Thursday, May 17, 2012

Redundant



“Have the courage to live. Anyone can die.” –Robert Cody

Today I spent much of the day crying. The tears kept flowing no matter how hard I tried to get them to stop, sometimes it feels as though I have been sucked into a parallel life that isn’t really my own. Yet I know that every pain I feel is mine, 100%. I am sad, I am depressed. Parts of me even feel devastated today.

Over what?

Over everything, going back to when I was a young child to things that I live with today and will continue to live with tomorrow and the day after that. Most of the year these things don’t bother me, they don’t get to me, but a few times a year I am in a tail spin and I am headed straight down. I put my arms out to break the fall but I hit and I hit hard. I survive the crash, but the crash was inevitable.
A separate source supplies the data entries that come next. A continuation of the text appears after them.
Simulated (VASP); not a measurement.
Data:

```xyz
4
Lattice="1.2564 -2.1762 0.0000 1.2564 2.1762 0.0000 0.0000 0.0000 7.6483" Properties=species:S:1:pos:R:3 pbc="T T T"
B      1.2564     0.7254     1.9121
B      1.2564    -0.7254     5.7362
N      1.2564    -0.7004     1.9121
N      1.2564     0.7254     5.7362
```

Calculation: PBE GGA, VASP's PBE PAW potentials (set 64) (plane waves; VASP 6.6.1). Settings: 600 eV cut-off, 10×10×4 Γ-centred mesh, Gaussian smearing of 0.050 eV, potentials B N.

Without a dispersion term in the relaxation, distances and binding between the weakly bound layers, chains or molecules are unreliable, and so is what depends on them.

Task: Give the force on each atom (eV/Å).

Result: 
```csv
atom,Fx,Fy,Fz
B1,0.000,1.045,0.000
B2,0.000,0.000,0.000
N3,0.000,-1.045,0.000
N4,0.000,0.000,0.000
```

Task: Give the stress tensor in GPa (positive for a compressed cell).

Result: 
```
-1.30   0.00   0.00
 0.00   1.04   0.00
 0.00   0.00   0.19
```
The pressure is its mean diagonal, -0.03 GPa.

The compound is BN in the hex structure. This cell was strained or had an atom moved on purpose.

I would love to be able to use these feelings for something good but I don’t possibly say how. I don’t see how I can move forward and leave the pain behind. The things that plague me left holes. They can’t be filled by a husband or a baby. I may be able to achieve joy and happiness but not a day will pass that I won’t think about the things that hurt me so.


I missed out on so much of my life because I was living a different one. Yet I honestly can say I have no regrets. No significant regrets anyway. I know without a doubt I did what I had to do to survive.
I don’t really have anything to say tonight. I am being redundant from last nights post as I am still feeling about the same.


“Death is not the greatest loss in life. The greatest loss is what dies inside us while we live.”